A Word of Encouragement from Elizabeth Rice Handford
“Daddy, I think God must get very tired of my having to say ‘I’m sorry’ to Him so often,” I said impulsively one summer day when our family was vacationing with my parents.
You understand, I was already middle-aged, and my father in his 80’s when this conversation took place. I was a pastor’s wife, a Sunday School teacher, a mother, and I’d been a Christian for most of my life—you’d think by now my life would be under control. My father and mother were godly parents, very strict but very loving. They set high standards of conduct for us, and they lived what they taught. I had accepted their high standards of conduct for my own. It was frustrating not even to meet my own standards.
So when I expressed my frustration to Daddy, he quickly said, “Oh, no, Libby, I think God looks down on you with great tenderness. I think He is very pleased with you.”
God looks down on me with tenderness? He Is pleased with me? That holy God, who is the essence of goodness, overlooks my failures? “No,” I thought, “God can’t condone sin. That’s a paradox! It can’t be true.” But, oh, how I longed for it to be true!
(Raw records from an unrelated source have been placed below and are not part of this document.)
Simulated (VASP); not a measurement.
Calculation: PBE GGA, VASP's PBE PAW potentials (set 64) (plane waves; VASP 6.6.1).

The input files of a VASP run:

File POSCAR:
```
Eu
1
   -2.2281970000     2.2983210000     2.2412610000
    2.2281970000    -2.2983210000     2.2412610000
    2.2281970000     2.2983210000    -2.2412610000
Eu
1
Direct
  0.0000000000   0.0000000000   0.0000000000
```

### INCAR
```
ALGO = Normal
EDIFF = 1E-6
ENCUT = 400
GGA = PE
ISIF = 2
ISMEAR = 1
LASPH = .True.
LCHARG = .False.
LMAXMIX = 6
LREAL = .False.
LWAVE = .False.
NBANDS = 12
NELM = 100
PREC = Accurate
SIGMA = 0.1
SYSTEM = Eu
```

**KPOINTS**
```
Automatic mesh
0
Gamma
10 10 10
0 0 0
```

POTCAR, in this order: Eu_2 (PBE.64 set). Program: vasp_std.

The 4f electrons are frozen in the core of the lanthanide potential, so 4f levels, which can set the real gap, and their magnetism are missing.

(As you know, a paradox is a “seemingly absurd or self-contradictory statement or proposition that when investigated or explained may prove to be well founded or true,” as the dictionary says.)
That conflict of ideas is why Hebrews 10:14 seemed to me like a paradox. It says:
By one sacrifice
He [Jesus] has made perfect forever
Those who are being made holy. Hebrews 10:14 niv
But “made perfect forever” simply doesn’t seem to fit in with “being made holy.” If I was “made perfect forever,” then why would I need “to be made holy”? The answer to this apparent paradox is found in the verse just before it. Hebrews 10:12 says:
“But when this priest [Jesus] had offered for all time
one sacrifice for sins, He sat down at the right hand of God. . . .
Because by one sacrifice He has made perfect forever
those who are being made holy.” Hebrews 10:12,14 niv
When I asked Jesus to forgive my sins, He did. He has paid the penalty for every one of my sins, all of them, past and future. So my record in Heaven is clear. Jesus gave me His righteousness. I “have been made perfect forever.” (I couldn’t, didn’t, do that; Jesus did it for me.)
But, as my friends would admit if you asked them, I still don’t always have myself under control. I’m often disappointed with my reactions. Hebrews 10:14 promises me that Jesus will continually guide me, help me; He will “make me holy.”
So, thank God, it’s not a paradox. His holiness and His forgiveness are not in conflict. Today we can rest in the assurance, when we’ve trusted Him, that His forgiveness is absolute, and He is committed to helping us, every day, to be more like Him in His holiness.